Personally I’d be entirely fine with seeing a sextant (hur hur etc) being in play. In my ignorance I class it within acceptable tech levels…
I rather took the level of naval technology to be quite high in Empire.
Anyone with the Fleet resource can reach far flung nations in DT. The people who became the Highborn were great sea-farers and the Brass Coast are.
And it would be super awesome if you could demonstrate roughly how you’d use such a thing in the field.
*…Along with a pamphlet proposing the Egregore bond and it’s enforcement of cultural trappings impede further technological progress…
We’ve got spyglasses. Sextants are basically like spyglasses right?
The important bit is to not make the if-then mistake (“If we have spectacles THEN we have GIANT SPACE LAZORS / submachine guns”)
So, for example, saying “IF We have sextants THEN we must be able to move navies across the bay of catazaar instead of moving them the way the rules say they move” is a recipe for either disappointment, or a punched crotch depending on who you speak to first.
I was recently having a conversation about this with friends. Surprisingly even today for my maritime qualification I had to learn using azimuth mirrors(sextant). Its easy to point out that we can easily be able to find latitude in the empire. But we cant find longitude. This means single ships and traders can use this, a magnetic compass and dead reckoning to navigate to the foreign nations. But explains why fleets need to stay near land due to the inaccuracy of these methods.
So basically, Sextants are pretty much reasonable.
But Navys have to use landmarks to keep the fleet together and correctly positioned.
The use of Day magic (or even a cantrip) to find out the exact time that the Sentinel Gate is going to open is already a thing. Which means that a low-ish mag Day ritual that divines the current time at a fixed reference point (such as Anvil) ought to be possible
And that means GIANT SPACE- … NO! not the crotch-punching…

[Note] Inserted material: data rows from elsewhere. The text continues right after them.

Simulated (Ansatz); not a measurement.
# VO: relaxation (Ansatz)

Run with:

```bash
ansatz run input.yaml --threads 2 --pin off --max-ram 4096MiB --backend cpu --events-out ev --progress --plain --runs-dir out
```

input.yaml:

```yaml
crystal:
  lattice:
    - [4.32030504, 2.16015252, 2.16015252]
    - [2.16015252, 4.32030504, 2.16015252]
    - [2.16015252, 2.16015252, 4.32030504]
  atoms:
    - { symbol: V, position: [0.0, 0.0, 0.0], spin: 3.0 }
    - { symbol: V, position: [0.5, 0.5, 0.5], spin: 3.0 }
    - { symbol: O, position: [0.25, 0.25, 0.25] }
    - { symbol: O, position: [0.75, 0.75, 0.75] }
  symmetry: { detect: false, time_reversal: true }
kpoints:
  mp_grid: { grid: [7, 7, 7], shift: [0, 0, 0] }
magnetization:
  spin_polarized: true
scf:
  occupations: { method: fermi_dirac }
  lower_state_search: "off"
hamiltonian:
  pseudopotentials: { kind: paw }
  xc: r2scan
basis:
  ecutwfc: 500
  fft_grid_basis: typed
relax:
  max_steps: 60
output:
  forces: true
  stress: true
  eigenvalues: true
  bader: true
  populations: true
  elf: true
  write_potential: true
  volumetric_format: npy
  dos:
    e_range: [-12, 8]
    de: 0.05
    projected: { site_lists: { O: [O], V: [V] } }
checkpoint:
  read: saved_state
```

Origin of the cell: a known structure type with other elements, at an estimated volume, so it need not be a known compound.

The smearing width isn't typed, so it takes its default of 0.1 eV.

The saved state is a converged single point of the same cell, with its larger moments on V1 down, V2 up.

To be honest, there’s been no need for the innovation of the calculation of accurate longitude within the Empire because we’re not trying to stop our navies being sunk in home waters while trying to sneak up on the perfidious Spanish. Maybe the great seafaring nations of the world do this, but they’re all foreign
Calculation of longitude from celestial bodies requires techniques invented by one or more geniuses, depending on how you do it. My headcanon is that math is a technology and, as we have a pre-gunpowder technical cut-off, we don’t have proof by induction, or calculus, and only just enough optics to build the Heliopticon. This has avoided the crotch-punching, at least so far
(Pocket-watches? They’re nice, but not very accurate are they? I have to re-calibrate mine at dawn, noon and dusk, from a book of tables that I keep in my tent. What? You don’t do that?)
Word Of Raff was that we could have any maths we could do with setting-appropriate technology, and the mathematicians who play must be VERY AWARE that this should be taken in the spirit that it was given - that is, discussing advanced pure maths with Day Eternals is big and clever but pulling an Enigma machine out of your ass isn’t!
Example: I was challenged to demonstrate a mathematical concept to a Day Herald by physical actions alone.
Hummm, are we geocentric because we’re pre-Copernican and no one has realised we’re heliocentric yet, or has someone proposed we’re heliocentric and been conclusively debunked because we are genuinely geocentric?